Intuition, discretion, deduction... Pure OSS 117!

Feb 24, 2012 20:24



With Michel Hazanavicius's The Artist primed to swoop up as many Academy Awards as it can Sunday night, I thought it meet to check out the first of his films to cross the Atlantic, the 2006 spy spoof OSS 117: Cairo, Nest of Spies. Based on the long-running OSS 117 series of spy novels, which actually produced a number of straight adaptations in the '50s and '60s, Cairo, Nest of Spies is the kind of film where you don't necessarily need to know the source to enjoy what it's spoofing. After all, super-suave spies are kind of universal, so taking one and turning him into an arrogant, chauvinistic dim bulb isn't much of a stretch in any language.
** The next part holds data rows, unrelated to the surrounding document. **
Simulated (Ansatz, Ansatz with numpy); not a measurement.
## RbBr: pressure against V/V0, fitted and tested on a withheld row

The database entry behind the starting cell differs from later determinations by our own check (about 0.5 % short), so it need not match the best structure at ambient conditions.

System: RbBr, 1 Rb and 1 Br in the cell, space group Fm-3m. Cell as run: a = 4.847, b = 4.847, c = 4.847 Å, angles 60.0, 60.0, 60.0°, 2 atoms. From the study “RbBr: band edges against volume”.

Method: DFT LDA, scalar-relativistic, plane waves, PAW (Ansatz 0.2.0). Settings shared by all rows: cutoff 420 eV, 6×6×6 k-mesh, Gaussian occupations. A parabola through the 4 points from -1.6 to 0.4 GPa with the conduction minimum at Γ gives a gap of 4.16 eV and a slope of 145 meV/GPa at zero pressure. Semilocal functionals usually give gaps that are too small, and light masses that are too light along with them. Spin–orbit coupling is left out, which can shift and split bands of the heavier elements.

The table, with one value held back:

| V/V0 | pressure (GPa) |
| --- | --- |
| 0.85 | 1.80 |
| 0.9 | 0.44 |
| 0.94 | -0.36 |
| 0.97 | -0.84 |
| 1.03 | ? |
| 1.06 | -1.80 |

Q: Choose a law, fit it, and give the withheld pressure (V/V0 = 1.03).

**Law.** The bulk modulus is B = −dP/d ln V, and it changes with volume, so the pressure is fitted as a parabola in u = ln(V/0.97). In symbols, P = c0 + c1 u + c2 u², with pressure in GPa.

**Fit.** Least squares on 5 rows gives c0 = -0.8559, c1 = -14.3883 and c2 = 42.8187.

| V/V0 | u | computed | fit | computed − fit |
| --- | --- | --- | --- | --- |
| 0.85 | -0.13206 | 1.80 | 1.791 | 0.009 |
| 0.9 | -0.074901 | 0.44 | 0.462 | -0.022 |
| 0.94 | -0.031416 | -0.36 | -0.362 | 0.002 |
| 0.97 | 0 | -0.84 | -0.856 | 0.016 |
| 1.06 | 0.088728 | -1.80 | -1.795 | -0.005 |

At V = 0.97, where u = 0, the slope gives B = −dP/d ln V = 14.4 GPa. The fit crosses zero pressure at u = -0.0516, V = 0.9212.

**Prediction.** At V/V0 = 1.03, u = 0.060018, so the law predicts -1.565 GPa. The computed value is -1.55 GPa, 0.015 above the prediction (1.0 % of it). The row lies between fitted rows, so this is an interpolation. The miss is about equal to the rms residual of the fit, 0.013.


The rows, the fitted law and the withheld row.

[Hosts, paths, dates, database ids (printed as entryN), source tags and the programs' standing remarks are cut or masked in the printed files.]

Proving that his knack for evoking bygone filmmaking eras didn't begin with The Artist, Hazanavicius opens the film with a vintage Gaumont logo and a black-and-white prologue set at the end of World War II, which finds French secret agent Jean Dujardin foiling the attempted getaway of a high-ranking Nazi. Ten years later, Dujardin is dispatched to Cairo (which Hazanavicius and his co-writer Jean-Francois Halin have multiple people refer to as a "nest of spies") to follow up on a comrade who has gone missing and is feared dead. His contact is secretary Bérénice Bejo, who is repeatedly taken aback by his unabashed ignorance of Egyptian culture, which causes him to stick his foot in it many times over before all is said and done. His other unlikely romantic interest is princess Aure Atika, who's after him for her own reasons (and somehow can't seem to resist his charms).

As is often the case with spoof films, not every joke lands and some of them fail to land several times over when they're turned into running gags. One notable exception is the mystery man in the fez who calls in every single one of Dujardin's moves, which has a funny payoff. I was also greatly amused by Dujardin's randomly triggered memories of frolicking on the beach with his dead colleague, which makes me wonder if he protests too much after a close encounter with a Russian heavy in a Turkish bath. And it's not every day that you see two men fight with chickens, so this film has that going for it as well. To sum up our hero, one of the villains says, "He's just a small spy with a big ego." That's as may be, but OSS 117's first outing did well enough for Hazanavicius and Dujardin to give him an encore just a few years later.